A compromise that appeared likely to end the bitter fight over the role of the Federal Trade Commission emerged yesterday after a meeting between congressional negotiators and President Carter.
Under the plan, the FTC could continue a number of major investigations, but would be forced to revise its controversial probe of television advertising directed at children.
The latest compromise, approved unanimously late yesterday by House conferees, would temporarily suspend the FTC's current children's advertising probe, but would permit the commission to vote to reopen it.
However, the FTC could only reopen the so-called "kid vid" case under a standard covering "false and deceptive" advertising, limiting the probe to advertising that is essentially inaccurate rather than misleading.
The FTC, under the compromise, would be able to conclude its rulemaking proceeding into pricing practices by the funeral industry, and its antitrust investigation of Sunkist, the giant agricultural cooperative, under some limitations.
The commission could also conclude an inquiry into the product and performance standards set by private industry boards, also under new limits imposed by Congress.
But the FTC would be forced to withdraw its petition to designate the Formica trademark as a "generic" product name which would be used by all suppliers.

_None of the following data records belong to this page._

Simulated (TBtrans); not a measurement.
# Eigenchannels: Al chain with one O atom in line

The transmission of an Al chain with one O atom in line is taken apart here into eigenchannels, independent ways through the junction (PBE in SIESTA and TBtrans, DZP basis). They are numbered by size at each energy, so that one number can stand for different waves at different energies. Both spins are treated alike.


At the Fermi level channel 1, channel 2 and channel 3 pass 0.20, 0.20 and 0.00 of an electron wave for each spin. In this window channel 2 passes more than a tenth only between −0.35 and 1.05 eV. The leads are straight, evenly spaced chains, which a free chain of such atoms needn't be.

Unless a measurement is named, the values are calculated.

Although the compromise must be approved by the full House and Senate, negotiators for the two houses said yesterday that the four-year-long struggle appeared over.
Sources said that yesterday's early-morning White House meeting set the stage for development of the latest compromise plan. President Carter took what sources called a "tough" position against Congressional actions to gut existing cases and complained frequently about his ideological problems about the two-house legislative veto, whic appears certain to emerge from the conference committee.
But rep. James Broyhill (R-N.C.), the ranking minority member of the House Commerce committee, insisted after the meeting of the House conferees that Carter "is just not going to get everything he wants.
"Presidents make a lot of statements like that, but they have to compromise," Broyhill said.
But FTC officials, including Chairman Michael Pertschuk, went out of their way to praise Carter's role in building an apparent concensus. "The American consumer and the FTC owe the president an enormous debt," Pertschuk said.
How the compromise would ultimately affect the Ftc's inquiry into children's television advertising was not clear yesterday.
Ftc sources said they believe the agency can pursue its case against "kid vid" advertising under the requirements of the compromise, since the advertising claims the FTC is concerned about can be attacked as "deceptive" as well as "unfair."
Nevertheless, lobbying continued throughout the day yesterday to tailor the final language of the bill in a way to block the FTC's "kid vid" case. Lobbyists for the sugar products industry were trying to have the children's advertising inquiry labeled "fundamentally flawed" in the final FTC bill, and require the commission to reopen the inquiry for further testimony.
Ford, the leading critic of the "kid vid" inquiry, said Congress would hold hearings to define the FTC's authority to regulate "unfair" advertising, noting that no new investigations on those grounds could be begun for three years. He said he thought that other industry groups that had feared becoming targets of such FTC actions would be reassured by the compromise.
Packwood, however, was disappointed by the outcome of the "kid vid" compromise. "Three principal groups want this bill changed -- the advertising industry itself, sugar and tobacco. They're getting their way," he said.
Another new proposal which surfaced in the House agreement called for the establishment of a panel composed of representatives of the FTC, and the Department of Agriculture and Justice to monitor FTC regulation of agricultural cooperatives. Lobbyists for cooperatives have argued that the FTC has no authority to regulate cooperatives such as Sunkist.